Celebrating Women’s History Month: Alma Duckworth and Rebecca Jones

Celebrating Women’s History Month: Alma Duckworth and Rebecca Jones

As Women’s History Month comes to a close, we remember two sisters, Alma Duckworth and Rebecca Jones, whose quiet dedication to preserving history and the natural environment continues to shape the Upper Valley landscape. 

Born Alma Rose Field and Rebecca Field in 1899 and 1905, respectively, the sisters grew up on the historic Cold Brook Farm in Montague, Massachusetts. Both had a deep appreciation for nature and the arts. Alma, an avid antiques collector and gardener, spent much of her life in Springfield, Massachusetts with her husband Harold Duckworth. Rebecca was a talented painter, sculptor, and architect who studied at the Massachusetts Agricultural College, the Massachusetts Art School, and in Munich, Germany. She later married fellow artist Frederick Jones and worked for the Works Progress Administration and the Pratt and Whitney drafting department before becoming a teacher and arts community leader in Hartford, Connecticut.

By the 1970s, the sisters were both widowed, and Rebecca moved north to join Alma, who was then living in the historic Wilcox House in Orford. The sisters soon started to chafe at the proximity of their neighbors, though, complaining that Orford had grown “too stuffy.” Then in their eighties, they purchased the historic Daniel Carr House in North Haverhill and embarked on an ambitious restoration. 

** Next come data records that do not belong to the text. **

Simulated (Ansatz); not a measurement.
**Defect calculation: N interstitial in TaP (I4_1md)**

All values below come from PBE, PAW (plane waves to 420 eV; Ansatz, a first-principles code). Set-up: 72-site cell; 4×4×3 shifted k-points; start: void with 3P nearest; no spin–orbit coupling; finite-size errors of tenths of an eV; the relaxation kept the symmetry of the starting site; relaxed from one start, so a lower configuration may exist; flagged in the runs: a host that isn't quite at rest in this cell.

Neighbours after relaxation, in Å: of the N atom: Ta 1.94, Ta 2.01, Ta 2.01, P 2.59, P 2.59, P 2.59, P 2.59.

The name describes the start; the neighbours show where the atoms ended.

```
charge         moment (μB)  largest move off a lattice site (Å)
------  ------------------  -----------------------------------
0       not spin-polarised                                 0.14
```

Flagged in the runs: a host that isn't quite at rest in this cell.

The property,  a dilapidated farmhouse abandoned for decades amidst the fields of dairy farms, was a diamond in the rough, with wall murals thought to be painted by noted folk artist Rufus Porter

With Alma’s antiques expertise and Rebecca’s architectural knowledge and artistic eye, the home was in safe hands. Their sympathetic, historically accurate restoration brought the property back from the brink of total disrepair. 

The sisters also sought to restore the home’s original parcel of land, gradually acquiring 260 acres of woods and fields. When they weren’t working on the home itself, Rebecca could often be found horseback riding across her land and neighboring dirt roads, while Alma was usually hard at work in the garden. 

Though Alma lived to 103 and Rebecca to 97, they hoped their home, which they called Brierfields, would stand for many more centuries. They protected the building with a preservation easement held by Historic New England and donated a conservation easement to UVLT to keep the land intact and undeveloped. 

Despite their remarkable lives and the magnitude of their gift to the community, Alma and Rebecca remained humble and understated. In 1995, when we asked Alma if she had a message for future generations, she wrote, “I really can’t think of anything I could write that would be of interest to anyone. The snow has made everything more beautiful than ever, and the only excitement right now is 32 turkeys in the cornfield and an antlered stag foraging for apples under an old tree. All good wishes for Christmas and 1996.” 

But Alma and Rebecca’s impact needs no words.  Instead, we see it in that beautiful winter snow she described, falling on fields and forests that will remain untouched thanks to the sisters’  generosity and vision.